Wednesday, November 18, 2009

The Lacuna

I've been reading The Lacuna, Barbara Kingsolver's new novel about the artistic and political maturation of a peripatetic young writer. I just completed a lengthy passage about the protagonist's relationships with Frida Kahlo (who serves as the writer's friend and muse), Diego Rivera, and Leon (Lev) Trotsky, the Bolshevist thinker and leader exiled from Russia after a split with Stalin.

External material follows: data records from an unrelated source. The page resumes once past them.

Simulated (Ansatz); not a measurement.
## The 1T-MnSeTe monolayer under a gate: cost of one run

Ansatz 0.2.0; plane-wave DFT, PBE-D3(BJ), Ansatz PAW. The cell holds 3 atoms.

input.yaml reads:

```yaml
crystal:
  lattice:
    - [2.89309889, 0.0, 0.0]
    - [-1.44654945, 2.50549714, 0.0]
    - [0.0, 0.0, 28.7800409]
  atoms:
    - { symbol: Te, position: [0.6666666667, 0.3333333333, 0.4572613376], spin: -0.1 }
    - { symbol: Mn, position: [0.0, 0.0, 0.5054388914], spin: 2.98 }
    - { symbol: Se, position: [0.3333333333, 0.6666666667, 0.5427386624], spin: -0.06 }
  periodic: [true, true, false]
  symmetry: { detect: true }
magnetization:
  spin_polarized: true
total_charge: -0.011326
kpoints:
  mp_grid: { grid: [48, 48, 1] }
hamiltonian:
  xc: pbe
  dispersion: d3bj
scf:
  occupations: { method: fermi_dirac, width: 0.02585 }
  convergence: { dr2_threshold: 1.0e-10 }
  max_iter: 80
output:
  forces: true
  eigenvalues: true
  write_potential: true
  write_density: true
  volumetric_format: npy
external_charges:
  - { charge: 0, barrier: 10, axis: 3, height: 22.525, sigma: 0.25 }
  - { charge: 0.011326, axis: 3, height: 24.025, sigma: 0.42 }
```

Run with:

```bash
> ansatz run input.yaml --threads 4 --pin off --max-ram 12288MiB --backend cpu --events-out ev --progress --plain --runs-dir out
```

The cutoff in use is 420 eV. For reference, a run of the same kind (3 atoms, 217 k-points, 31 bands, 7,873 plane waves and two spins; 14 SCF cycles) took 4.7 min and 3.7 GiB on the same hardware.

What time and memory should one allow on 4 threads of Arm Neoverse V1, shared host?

Kingsolver has a genuine gift for finding and exploring the humanity of such iconic figures, as exemplified by this poetic, evocative paragraph describing Trotsky's wife Natalya:
Perpetua has walked down the street twice this week, to deliver some pottery Natalya liked especially. Her favorite is the white glazed platter with a fish leaping over it, a gift from Frida when they first arrived. Natalya thanked Perpetua and put it away in a cabinet, but today she has brought it out and set it against the wall. In the years with Lev her world has been so constrained, with so few objects of beauty in it. She is not a bulldog, only a woman pressed into the shape of a small jar, possibly attempting to dance in there. It shows in the way she places a seashell on a window sill, a red-painted chair in a corner: she is practiced in the art of creating a still life and taking up residence inside it.

3 comments:

Scrumpy said...

Okay, I just had to go and look up the word peripatetic.

K. said...

The funny thing is, I just reached the point in the book where the guy stays put!

mommapolitico said...

I need to pick that one up. Kingsolver has a beautiful ear for language and a real knock for character.

Reading the new John Irving, "Last Night at Twisted River." I'm a longtime fan, but it isn't doing it for me. Maybe it's me, though: have only had the time to read it in short spurts, and his books deserve more than that.

Hope you are healing well and feeling fine. Thanks for the recommendation of the Kingsolver book!